Their conservatism may be only senseless inertia in many, still, as a whole, they play a most salutary and important part in checking the mad career of rampant reformers, born too long before their time.

The chronic aversion which a majority of the profession entertain to departing from the ancient landmarks which their fathers have established, operates as a clog to the progressive movements of the age. Old lawyers object to legal reforms, because they very naturally prefer the time-honored system to learning a new practice in which they have had no more experience than the more youthful members of the bar. Their ideas have run so long in the rut of precedent, that they cannot be diverted to meet the wants of a changing society, and adapt themselves to the reforms of a more enlightened age. What may be an offspring of barbarism, they often look upon as the wisdom of centuries. Then, again, many regard the law as a dextrous foil to thurst or parry with, as occasion requires, and never dream that it may serve the great ends of humanity and public benefaction.

Let us now take a glance at the present aspect of this profession, and compare it, in point of ability, character and accomplishments, with what it was in the earlier days of our Republic.

Not many months gone by, two of the brightest stars in the galaxy of legal talent dropped from their places, and left it almost in utter darkness. Rufus Choate and Nicholas Hill were, at the periods of their decease, concededly the ablest representatives of their profession. Choate, as a brilliant advocate and exemplar of forensic eloquence, a lawyer who sweetened his judicial acquirements with the amenities of art, literature and science, was without a rival in the Union ; Hill, as a profound jurist, a subtle analyzer of legal principles, an enthusiastic delver in the mines of precedent, and a logician that carried conviction to the minds of the bench, was without a compeer in the annals of the bar. Both have passed away, and their loss creates the same permanent vacancy in the bar that the death of Webster and Clay occasioned in the Senate.

But if we take a more extended view of the legal fraternity of to-day, and judge of it as a whole, and not by its most distinguished votaries, it will appear, I think, that the average character and ability of this class of men have essentially deteriorated during the last thirty years.
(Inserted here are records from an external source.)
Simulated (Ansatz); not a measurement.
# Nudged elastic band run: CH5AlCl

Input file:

The law was once reckoned among the learned professions, but it is less worthy that rank now than formerly. In the days of Wirt, Pinckney, Otis and Henry; and later, when Marshal, Kent and Story shed a dazzling lustre over the profession they adorned, it must have been something of an honor to have been a member of the bar in good standing. Now the titles of attorney and counsellor give no particular prestige to their possessor, and they are no longer suggestive of the same admirable qualities that were implied by the in former times. It is not a very great achievement to get admitted to practice now, but the labor requisite to become a good lawyer can never be diminished Years ago, the legal student was required to pass through a preparatory course of seven years, studying the classics four and the law three years. He was then admitted as an attorney, and after three years' actual practice, took the degree of counsellor.

The discipline and thorough training which this long term of study involved, necessarily imparted something like adequate qualification to the youngest practitioner, and inspired a kind of confidence in his first clients. But how is it now? Lawyers are made with quite as much facility as doctors, and both can get a license to bleed people for about the same sacrifice of time and money.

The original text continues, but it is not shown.